PLYMOUTH Comedy Club’s big summer show, the Night of Headliners, coincided with an electrical storm hitting the city – appropriate as there was plenty of lightning wit inside the Holiday Inn.
Top of the bill Roger Monkhouse possessed some of the cleverest, sharpest and most satirical material of any of the dozens of laugh merchants this growing comedy club has brought to the Ocean City.
He managed to take in the world’s trouble spots, immigration, diversity Scottish independence and even how all bald middle-aged men, like himself, look alike.
He has a relaxed, winning demeanour which makes you think he’s talking just to you.
Perhaps, a little of his more razor-like satirical comments by-passed some of the 400-strong audience, especially those strolling down the road towards inebriation, but if there’s been a more keen observer of political behaviour then it’s hard to recall one.
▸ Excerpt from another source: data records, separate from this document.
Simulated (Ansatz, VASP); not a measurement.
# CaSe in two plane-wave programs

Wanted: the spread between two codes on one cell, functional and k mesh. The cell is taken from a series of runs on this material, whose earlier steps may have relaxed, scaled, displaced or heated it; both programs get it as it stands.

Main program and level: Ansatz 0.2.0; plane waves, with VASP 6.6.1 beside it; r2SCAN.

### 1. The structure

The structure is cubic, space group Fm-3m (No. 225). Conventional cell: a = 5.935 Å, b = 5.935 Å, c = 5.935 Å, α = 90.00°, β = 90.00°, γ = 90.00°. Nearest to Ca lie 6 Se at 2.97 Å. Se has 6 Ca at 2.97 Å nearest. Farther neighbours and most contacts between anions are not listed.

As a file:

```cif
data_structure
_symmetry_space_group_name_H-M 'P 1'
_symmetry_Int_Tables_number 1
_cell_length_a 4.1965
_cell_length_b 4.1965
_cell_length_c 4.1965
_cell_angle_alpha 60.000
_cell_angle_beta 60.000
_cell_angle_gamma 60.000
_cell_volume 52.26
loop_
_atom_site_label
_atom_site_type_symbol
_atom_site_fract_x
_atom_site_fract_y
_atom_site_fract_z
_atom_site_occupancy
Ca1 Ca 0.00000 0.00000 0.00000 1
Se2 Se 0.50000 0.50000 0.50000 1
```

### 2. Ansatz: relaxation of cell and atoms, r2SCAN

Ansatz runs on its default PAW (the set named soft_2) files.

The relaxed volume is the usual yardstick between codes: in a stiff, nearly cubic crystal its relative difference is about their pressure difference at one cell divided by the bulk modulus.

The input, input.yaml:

But Roger wasn’t the only success on the night – in fact, there wasn’t a single act on the bill that failed to deliver.
And that included compare Dave Williams, who had the unenviable task of stepping into the well-worn sneakers of regular MC Chris Brooker, who’s touring with a wrestler (don’t ask).
Chris is a huge part of the club, a brilliant funnyman and a mainstay of why it even exists. But Dave was an ample substitute and particularly endearing for his apologies every time he lapsed into “filth”. His interaction with the audience was also first rate, and hysterical.
But perhaps it was Geordie Barry Dodds who had the joke of the night. In a first rate set, taking in alcohol sales and limos, his crack about the history of Leeds Metropolitan University drew laugher and applause. A showstopper.
But he wasn’t alone in bringing the audience to delight. The two women on the bill produced excellent sets too.
Canadian Allyson Smith’s impersonations of Shakira and Britney were nothing short of brilliant. And she’s right, there are not enough songs about going to the gym and not eating crisps.
Kiri Pritchard-McLean, from Manchester, was younger than the rest, but still hit the funny bone of the mostly middle-aged audience, with her take on house prices, weight loss, and the loss of natural habitat for a pesky creature I can’t name in front of children.
In all, another night of triumph for the Comedy Club, which returns in the autumn, Chris Brooker no doubt back in post-wrestling, wise-cracking form.